White Supremacists Discuss Impact of Charlottesville Incident
White supremacists debated the impact of last summer’s Charlottesville rallies, another illustration of the lingering divisiveness throughout the white supremacy movement.
On November 2, user Vermont on the Goyim Know forums started a poll asking members if Charlottesville “was a net gain or net loss.”
As of 4:50pm EST, thirty-nine percent of poll participants voted “net neutral” while the same amount voted “net gain.”
Only 22 percent of participants voted that the Charlottesville incident was a “net loss” for their cause.
“I don’t see how it could be anything but a net loss,” smith35 wrote in response to Vermont’s post.
“We were growing before C’ville and now? I’m not sure.”
However, user ionwhitelll begged to differ:
“It was a net gain. The AltRight and Daily Stormer became part of the national conversation, and remains an established part of it.”
Meanwhile, users Cobalt_60 and Che more or less opined that “any press is good press.”
Forum members also talked about the impact Charlottesville had on The Daily Stormer, a neo-Nazi publication that recently found a new home on the clearnet after being temporarily shutdown by the government of Anguilla.
“For [The Daily Stormer]? I don’t know the statistics but I doubt it will do any good to constantly be changing hosting servers,” voiced user Misos.
“Not for [The Daily Stormer] but for the survival of the white race in general,” replied Vermont.

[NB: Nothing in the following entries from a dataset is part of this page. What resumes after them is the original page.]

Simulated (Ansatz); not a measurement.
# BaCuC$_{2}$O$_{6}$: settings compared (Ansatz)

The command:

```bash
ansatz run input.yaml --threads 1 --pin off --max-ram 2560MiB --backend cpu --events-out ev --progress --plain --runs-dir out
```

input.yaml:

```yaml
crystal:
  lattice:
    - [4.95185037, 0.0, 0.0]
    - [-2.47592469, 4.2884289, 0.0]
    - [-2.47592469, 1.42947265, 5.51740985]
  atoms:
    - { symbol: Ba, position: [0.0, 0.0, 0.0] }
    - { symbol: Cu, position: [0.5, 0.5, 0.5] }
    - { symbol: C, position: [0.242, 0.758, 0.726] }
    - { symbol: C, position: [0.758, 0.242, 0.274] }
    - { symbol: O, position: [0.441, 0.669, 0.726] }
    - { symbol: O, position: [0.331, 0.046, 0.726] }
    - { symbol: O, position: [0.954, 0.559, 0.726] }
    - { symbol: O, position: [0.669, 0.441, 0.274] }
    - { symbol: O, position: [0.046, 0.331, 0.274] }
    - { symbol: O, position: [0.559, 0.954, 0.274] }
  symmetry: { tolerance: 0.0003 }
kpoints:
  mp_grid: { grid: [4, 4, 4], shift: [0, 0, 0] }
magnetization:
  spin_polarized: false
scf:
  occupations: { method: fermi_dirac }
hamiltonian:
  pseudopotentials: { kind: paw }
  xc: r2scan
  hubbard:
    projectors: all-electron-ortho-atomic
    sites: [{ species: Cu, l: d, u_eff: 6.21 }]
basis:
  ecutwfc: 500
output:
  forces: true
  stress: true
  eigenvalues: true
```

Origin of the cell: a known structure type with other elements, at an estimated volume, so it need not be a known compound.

But perhaps the most disturbing of the responses came from a user named Mosin-Nagant who wrote that from a “militaristic standpoint, 3 enemy combatants are dead. That’s good for us.”
The Goyim Know poll is hardly exhaustive of white supremacist opinions about the Charlottesville rallies, but it is illustrative of the disaccord currently debilitating the movement.
According to the Anti-Defamation League, internal conflict in the white supremacy movement has increased since the “Unite the Right” rally in Charlottesville last summer.
White supremacist “factions” are reportedly at odds about how they should act, dress, and “promote their cause” during protests.
One side argues that the movement should embrace “American Nationalism” and support a form of racism that appeals to conservatives with unifying symbols like the American flag.
And the other, the so-called “hard right” faction, proposes a National Socialist approach with militant attire and strong language.
Key supremacist leaders also criticized how last week’s “White Lives Matter” rally in Shelbyville, TN was handled.
Additionally, Hunter Wallace, the public relations chief of League of the South and Evan McLaren, the executive director of the National Policy Institute, have engaged in a rather public argument about the movement on Twitter, which exposes the movement to further criticism from internal and external forces.
Left unaddressed, the painful cycle of fragmentation will continue until white supremacist leaders adequately address their differing opinions in a timely and orderly fashion.
With dozens of groups each claiming to represent white America in a wide variety of ways, it seems that last summer’s “Unite the Right” rally managed to do the exact opposite of its name.